And he conceded: “I can confirm that about 10 per cent of pensioners, and there’s two-and-a-half million pensioners, will have a minor impact.”
At issue is the current operation of a 30-year-old concession on dividends.
In 1987, the Labor government introduced dividend imputation — franking — to prevent company profits being taxed twice. The profits were taxed at source and it was considered unfair for the after-tax profits to be taxed again as income when shareholders received dividends.
In 2000, the Coalition government, with Labor support, allowed people who paid little or no tax to get a cash refund from the ATO on franked dividends.
A succession of recent reviews of the tax system have warned the growth in the refunds is draining revenue.

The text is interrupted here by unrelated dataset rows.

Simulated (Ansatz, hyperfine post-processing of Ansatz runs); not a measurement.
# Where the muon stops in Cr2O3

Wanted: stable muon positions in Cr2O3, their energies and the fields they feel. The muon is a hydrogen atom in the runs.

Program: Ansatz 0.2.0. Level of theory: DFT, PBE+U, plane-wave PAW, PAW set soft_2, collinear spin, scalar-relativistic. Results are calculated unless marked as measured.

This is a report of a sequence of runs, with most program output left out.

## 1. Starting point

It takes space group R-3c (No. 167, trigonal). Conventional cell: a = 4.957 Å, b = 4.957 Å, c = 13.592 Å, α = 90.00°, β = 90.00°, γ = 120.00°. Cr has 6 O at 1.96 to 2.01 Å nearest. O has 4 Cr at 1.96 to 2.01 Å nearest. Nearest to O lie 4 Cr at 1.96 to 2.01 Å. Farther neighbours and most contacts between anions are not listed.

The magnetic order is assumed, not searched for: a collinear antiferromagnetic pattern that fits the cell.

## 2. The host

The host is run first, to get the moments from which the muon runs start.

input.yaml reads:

A 2015 Government review said: “There are some revenue concerns with the refundability of imputation credits.”
The measure had a relatively low cost to government revenue when introduced nearly 20 years ago, but now will soon cost between $6 billion and $8 billion a year.
Labor says savings from its reforms would add $59 billion to the Budget over 10 years, which could be used to ease the deficit and to fund education and health programs.
Treasurer Scott Morrison said “a fundamental principle of fairness” was at stake.
“Why is it fair for you and I to be able to hold shares in companies that have franked dividends and we can get the full value of those franked dividends to reduce our tax, but a pensioner, someone on a low income, a self-funded retiree, should not get the full value of that?” he said. “That’s just basically unfair.”
Labor’s Jenny Macklin compared the Government’s current concern for pensioners with its past treatment.
Ms Macklin, shadow minister for families, said the Coalition’s 2014 Budget removed $1 billion worth of pensioner concessions and ended the $900 seniors’ supplement to self-funded retirees receiving the Commonwealth Seniors Health Card.
The 2015 Budget reduced the pension to around 370,000 recipients, said Ms Macklin.
Mr Morrison wants to axe the Energy Supplement to two million Australians, including around 400,000 pensioners. This would cut $14.10 a fortnight from a single age pension or $365 a year.